Much of the pressure for the stimulus came from the LDP’s coalition partner, New Komeito, a Buddhist-linked party. It has had little influence in government affairs, but with the LDP in disarray it is making its presence felt. Many New Komeito members are pacifists, and it pressed the government to shorten the coming Diet session, meaning it would not have time to use its supermajority to renew the Indian Ocean mission. More than anything, this may have tipped Mr Fukuda into resigning.
The man who negotiated with New Komeito over the truncation of the Diet session and, unwittingly or not, thus helped undermine Mr Fukuda, was Taro Aso, the LDP’s secretary-general. After a strong showing behind Mr Fukuda in the last leadership election, he is now the clear favourite to take over as party president and prime minister after the LDP votes on September 22nd. Mr Aso, a 67-year-old Catholic, is from a prosperous right-wing family. He was foreign minister under both Mr Koizumi and Mr Abe. A hawk who wants Japan to play a much more robust role abroad, Mr Aso is also an original compared with more ideological conservatives. For instance, he advocates taking the sting out of the militarist Yasukuni shrine, which bedevils Japan’s relations with its neighbours, by moving worship of Japan’s war dead to somewhere less contentious.
Asonomics
On domestic matters, he favours a stimulus package, but opposes a return to the LDP’s big-spending ways. Other than that, he seems rather unsure of his own core economic convictions. That is a potential weakness. Another is a reckless tendency for loose talk. For now, that may matter less than that Mr Aso is congenial, popular with the LDP’s grassroots and the public. An unabashed fan of manga comics, the shares of whose publishers soared this week, he loves to press the flesh. Above all, he lacks the morose frown and sagging chops of both Mr Fukuda and Mr Abe.

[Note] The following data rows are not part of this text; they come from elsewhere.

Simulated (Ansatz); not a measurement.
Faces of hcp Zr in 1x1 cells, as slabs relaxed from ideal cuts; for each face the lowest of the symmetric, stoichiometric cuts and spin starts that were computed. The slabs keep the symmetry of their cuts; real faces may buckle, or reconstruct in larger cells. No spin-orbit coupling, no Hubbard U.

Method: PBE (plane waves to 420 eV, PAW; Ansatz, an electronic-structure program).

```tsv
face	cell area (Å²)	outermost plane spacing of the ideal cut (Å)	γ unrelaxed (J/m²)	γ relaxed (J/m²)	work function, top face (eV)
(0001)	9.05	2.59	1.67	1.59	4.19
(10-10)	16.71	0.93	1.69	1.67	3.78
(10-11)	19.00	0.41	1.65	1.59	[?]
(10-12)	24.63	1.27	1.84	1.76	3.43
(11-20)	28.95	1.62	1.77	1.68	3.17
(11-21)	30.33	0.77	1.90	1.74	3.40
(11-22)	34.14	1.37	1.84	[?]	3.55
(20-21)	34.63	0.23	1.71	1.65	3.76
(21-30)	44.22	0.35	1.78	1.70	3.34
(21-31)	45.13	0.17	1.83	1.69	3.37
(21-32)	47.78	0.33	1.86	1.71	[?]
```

Mr Aso will face a challenge from Yuriko Koike, a former defence minister, who will try to rally disaffected Koizumi followers behind her. But winning the party’s nomination will be the easy part. Yukio Hatoyama, the DPJ’s secretary-general, promises “all-out war”, expecting to bring down the government by year-end. He says the DPJ will oppose the stimulus package, which he describes as “half-baked”, favouring the LDP’s traditional interests over the elderly and the weak. By opposing the Indian Ocean operation, Mr Hatoyama says the DPJ can help split the ruling coalition. He mentions coyly that New Komeito has recently been eager to talk to the DPJ.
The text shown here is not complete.